Not so fast
Updated: 2013-01-18 08:40
By Yao Jing, Cecily Liu and Hu Meidong (China Daily)
Employees of Hengan International Group check the products at the company's workshop in Jinjiang. The company went public in Hong Kong in 1998. Provided to China Daily
Companies must think twice before planning IPOs / floats in overseas bourses, experts warn
The numbers are staggering for any Chinese CEO hoping to take his company public: More than 800 companies are on waitlists to secure initial public offerings in the nation's stock markets.
Last year, there was a 43.5 percent decline (from the previous year) in the number of Chinese companies that went public and a 57.2 percent drop in the amount of funds raised.
Those are not very promising prospects. That is, unless you're a CEO looking abroad.
As of Jan 1, the China Securities Regulatory Commission enacted new guidelines to lower the barrier on companies interested in an overseas listing. In effect, it stripped away the regulations that required Chinese companies applying for an overseas IPO must have at least 400 million yuan ($64 million; 48 million euros) in net assets and that they must raise $50 million (37 million euros) or more as well as generate a minimum of 60 million yuan in annual profits.
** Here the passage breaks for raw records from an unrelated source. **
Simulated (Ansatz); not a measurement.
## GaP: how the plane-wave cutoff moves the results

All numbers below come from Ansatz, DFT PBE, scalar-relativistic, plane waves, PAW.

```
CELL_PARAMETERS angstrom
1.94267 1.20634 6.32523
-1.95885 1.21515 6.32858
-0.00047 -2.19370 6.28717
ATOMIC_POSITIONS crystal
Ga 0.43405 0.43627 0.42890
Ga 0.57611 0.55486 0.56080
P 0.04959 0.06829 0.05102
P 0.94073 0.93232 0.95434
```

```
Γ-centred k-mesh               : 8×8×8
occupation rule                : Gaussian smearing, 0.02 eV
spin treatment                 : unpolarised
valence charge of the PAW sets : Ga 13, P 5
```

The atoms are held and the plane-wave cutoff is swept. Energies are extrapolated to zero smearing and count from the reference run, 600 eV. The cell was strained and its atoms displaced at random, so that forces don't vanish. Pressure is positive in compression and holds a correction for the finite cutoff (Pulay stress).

Zhang Qi, a financial analyst at Zero2IPO Research Center, says that "the new rules will help ease the pressure on China's A-share markets and (Chinese companies interested in going public) can raise funds from overseas markets to develop their businesses".
The timing of the lowered threshold couldn't be more right for China. The mainland's stock markets are heading into a third year of decline and smaller companies are in dire need of financing. The new guidelines should allow easier overseas listings for the nation's small, private businesses, who now only have to meet the standards of the market in which they want to sell shares.
But before the guidelines were passed, several small and medium-sized companies from China had already found a way to go public on overseas stock markets through the so-called red chip structure. The process is simple: Companies first establish an offshore holding company, which then acquires control over the operating company in China; when the holding company secures its IPO, it no longer needs CSRC's approval.
With the regulation change, Chinese SMEs can still go public overseas through the red-chip structure. This has led many industry insiders to believe the new regulation will have little impact on Chinese IPOs in overseas markets, though they point out that the new rules reflect a new CSRC attitude, akin to an encouraging message for Chinese SMEs listing overseas.
"The new regulation reflects a more open minded attitude of the CSRC. It allows Chinese companies more opportunities to choose a suitable overseas market for IPO rather than being prevented from getting to that point by domestic rules," says Amanda Yao, a senior associate at international law firm Pinsent Masons LLP.
But Yao clarifies that "the new regulation applies directly to a listed company incorporated in China, which is traditionally more popular for State-owned companies' listings in Hong Kong.
"But most individually owned SMEs may still prefer to list overseas through the red chip structure," she says. "This is because overseas investors may feel more comfortable investing in a listed company set up in a jurisdiction they are more familiar with."
Matt Butlin, head of equities at Allenby Capital, is a bit cautious about Chinese companies looking overseas. Butlin is an adviser and broker on the Alternative Investment Market, the London Stock Exchange's market for small cap companies that was launched in 1995.
About 40 Chinese companies are currently listed on AIM, which has no profit or market cap requirements for IPO candidates.
He says London advisers know there is a limited investor appetite for small Chinese companies.